Does 'unbiased' equal 'peer reviewed'?

Does 'unbiased' equal 'peer reviewed'?

If ones opinion piece on evolution is 'peer reviewed' is it also unbiased? really?

Comments

  • Unbiased is usually something that is said to cover up ones biased opinion.

    Sort of like faux news and the line fair and balanced.

  • Why would an opinion piece be peer reviewed?

    Scholarly peer review is used to ensure that an article meets certain standards before it is published in a professional journal, so that conclusions that may have an impact on the particular scholarly discipline don't slip by without examination.

    Opinion pieces may have a similar impact, but are intended to be discussed after the fact.

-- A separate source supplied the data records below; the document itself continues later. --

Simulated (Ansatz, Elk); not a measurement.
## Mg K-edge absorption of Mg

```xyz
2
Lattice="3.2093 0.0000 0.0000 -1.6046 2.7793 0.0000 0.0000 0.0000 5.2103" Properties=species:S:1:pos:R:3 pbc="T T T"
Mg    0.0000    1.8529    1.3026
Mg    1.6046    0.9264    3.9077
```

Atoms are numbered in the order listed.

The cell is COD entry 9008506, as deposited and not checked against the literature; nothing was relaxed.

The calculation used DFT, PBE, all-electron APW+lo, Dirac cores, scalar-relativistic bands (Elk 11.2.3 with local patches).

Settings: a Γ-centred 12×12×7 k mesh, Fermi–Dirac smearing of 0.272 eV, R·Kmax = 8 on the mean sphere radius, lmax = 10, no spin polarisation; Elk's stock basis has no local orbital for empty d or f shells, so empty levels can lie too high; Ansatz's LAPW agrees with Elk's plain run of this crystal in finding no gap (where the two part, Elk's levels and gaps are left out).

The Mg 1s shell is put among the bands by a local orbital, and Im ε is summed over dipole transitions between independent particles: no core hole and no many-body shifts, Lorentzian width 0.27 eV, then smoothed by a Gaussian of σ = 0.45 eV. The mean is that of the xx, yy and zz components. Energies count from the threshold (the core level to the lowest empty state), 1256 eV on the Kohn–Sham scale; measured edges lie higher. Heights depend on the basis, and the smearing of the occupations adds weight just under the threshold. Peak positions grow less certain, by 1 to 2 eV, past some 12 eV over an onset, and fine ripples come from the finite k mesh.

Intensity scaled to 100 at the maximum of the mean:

    Both may be published in professional journals, but opinion pieces can also appear in the popular press, or even on the internet with no standards at all. They really have very little to do with each other.

    http://en.wikipedia.org/wiki/Peer_review

    http://en.wikipedia.org/wiki/Opinion_piece

  • Only research papers are peer reviewed, that doesn't include "opinion pieces".

    And yeah, the scientific method makes it almost impossible to be biased towards one viewpoint when writing up the research paper. The only way you can have a bias is to fudge the results of an experiment, which would be quickly picked up during peer review anyway.

    Of course, the scientist can have their own personal biases towards things, but that wouldn't be part of the actual research.

  • Two separate entities, peer review can show up bais. Peer review simply means the theory can be reviewed by others and the results replicated EXACTLY as outlined in the paper making the theory become accepted. Bias is a personal thing which is easily extracted from any theories put forward by the method of peer review. Simply put keeping opinion and fact separate.

  • No peer reviewed generally means that others in your professin, who are of good standing and reputation in that profession, have reviewed a piece of work by another practioner of your profession. They will decide of the work merits publication in one of the professions journals based on the work's originality, academic soundness, and logical line of thought. But both the author and the reviewers maybe biased. If the bias on the author's part leads to unsupportable claims or conclusions, the work will be rejected. The bias on the reviewers' part can lead to the work being rejected or held up.

  • No of course not - your peers are biased - all humans are. Some of your peers will like you and some not. It will not be anything to do the quality of your work.

    I mark a lot of papers and I am very glad I don't actually see the writers of them because I would be even more biased than I am now - can't help making judgments based on quality of writing - grammar, punctuation and whether I can read it - some students' writing is appalling. I bend over backwards to try to be fair. That's all I can do.

    Sorry to burst your bubble but don't let anyone tell you they are completely unbiased - not possible.

    Mo

    University Lecturer (retired).

  • people who go to trial have a jury of their "peers" but ironically the juror isn't supposed to know you and in fact if he DOES know you, he won't be picked as a juror.